We are declaring December to be the transition month for ETAs also known as expanded text ads. Google has advised all AdWords advertisers to complete at least one expanded text ad for each active adgroup. Google has issued a statement that the traditional shorter text ads will be gradually faded out, with the most updated cut-off date being sometime in January. Hopefully by now, all AdWords advertisers have at least begun experimenting with the new ad format. If not, now is the time to act, and not just because the old ads will be going away in the not-too-distant future. There are also significant advantages to using the new expanded text ads, which is why we are declaring that this is the month to transition to ETAs.
Advantages to Expanded Text Ads
- They consume more real estate – Expanded text ads allow AdWords marketers to use up to 60 characters in the headline and 80 characters in the description. This makes them considerably larger than traditional, shorter text ads. In fact, they probably resemble organic listings in the new Google “4 Pack Listings” than they do the old fashioned AdWords text ads. Which leads to…
- Higher click-through rates – Simply by virtue of the fact that the new expanded text ads consume so much more space and are more visually appealing to Google searchers, expanded text ads tend to generate better click through rates. Essentially, with four ads at the top of the Google search results, and the new ETAs being longer and more compelling, the expanded text ads are stealing some of the clicks from the organic listings below. The click-through rate is also higher because…
- Better messaging – With all those extra characters available, savvy AdWords marketers are able to include more useful information, stronger competitive differentiators, and more compelling calls to action. It should also be noted that having an 80 character line allows marketers to for more complete and comprehensive thoughts. With traditional, shorter text ads, ideas were often interrupted by line breaks, or abbreviated for space. New expanded text ads allow for a more complete description and a cleaner presentation of those ideas. This even allowed AdWords marketers to…
- Dissuade the wrong clientele from clicking on your ads – This is one of the subtler and more overlooked opportunities presented by expanded text ads. Most AdWords marketers recognize some of the Google Searchers clicking on their ads reside on the fringes of their true target clientele. For instance, searchers may be looking for a different product that is closely related to you product, they may be looking for a product in a different price point, or they may be looking for specific sizes, capabilities, colors or styles that you do not carry. Including sizes, colors, price points, watts/volts, etc. and clarifying the specifics of your product can help keep the wrong people from clicking on your ads. This reduces costs, and costs per conversion.
Optimizing Expanded Text Ads
First and foremost, get them running ASAP. It is important to get at least one ETA in every single adgroup. The clock is ticking. More importantly, every day that you delay, you are failing to capitalize on the potential benefits expanded text ads provide.
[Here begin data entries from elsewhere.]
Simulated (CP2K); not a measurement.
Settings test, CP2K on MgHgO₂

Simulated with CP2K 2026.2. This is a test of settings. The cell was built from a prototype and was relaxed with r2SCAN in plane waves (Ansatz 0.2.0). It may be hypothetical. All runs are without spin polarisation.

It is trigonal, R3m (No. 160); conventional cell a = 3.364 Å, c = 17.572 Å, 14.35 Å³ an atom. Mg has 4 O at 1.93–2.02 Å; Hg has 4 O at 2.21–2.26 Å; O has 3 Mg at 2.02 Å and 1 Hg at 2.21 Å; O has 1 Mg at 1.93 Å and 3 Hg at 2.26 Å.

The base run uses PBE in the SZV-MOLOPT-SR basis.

- Splits test – Apparently some clients believe that the best use of an expanded text ad is to simply combine the verbiage from whatever traditional, shorter text ads they were running to form a single expanded text ad. These folks seemingly understood the value of split testing before. That value is even greater now, because expanded text ads afford you more flexibility and opportunities to experiment. FYI: you can split test expanded text ads with traditional ads so that you can monitor their performance against a baseline, and maintain your highest quality traditional text ads during the transition period.
- Keyword inclusion – Let’s be honest. We all have a handful of ridiculously long keywords that we love to capture. Perhaps things such as, “where do I buy…” or “how do I find a good…” are keyword phrases with fantastic conversion rates. In the past, it was nearly impossible to include these keyword phrases word for word in the ads, and certainly in the same line of the ad. With the new expanded text ads that is typically no longer the case, and almost every keyword phrase can be included in the description. It is our strong recommendation that you do not split keyword phrases between different lines in the ads. In the end, direct keyword inclusion has the potential to improve both quality scores and click-through rates.
- Placement within the ads – With two headlines and a longer description field there is actually quite a bit more freedom to move important elements of the text ads around. It makes a lot of sense to try different location (the beginning of the headline, the end of the headline, the end of the description) key elements of the ad, such as price, keyword phrase, call to action, etc.
- The dash – The way expanded text ads are structured, there will always be a dash between the first and second headline. Use this to your advantage. One possible use is to set off an important element such as the price, with a dash on one side and the built in dash on the other side. Another possible use is to use the dash as a punctuation, such as Stress – Free Installation” or even “Only $10 – day.” This creative use of the dash can make your ad copy more compelling and flow a little better. Remember it’s all about user experience.
- Ad Extensions – Expanded text as will still show ad extensions. However, many advertisers appear to be incorporating into the ETAs some of the points they found to be successful in the ad extensions, especially in the call out extensions. This means when the site link is shown the new ETAs seem redundant. Balance it. If you are moving the verbiage from and ad extension into your expanded text ad, which is a perfectly reasonable thing to do, it is important to edit the extension or remove it altogether. Again, user experience is the key and it makes a great deal of sense to provide new information. or more compelling calls to action in your ad extensions
We are very excited that the expanded text that are available and are as effective as initial results seem to indicate. Best of luck on maximizing the new expanded text ads.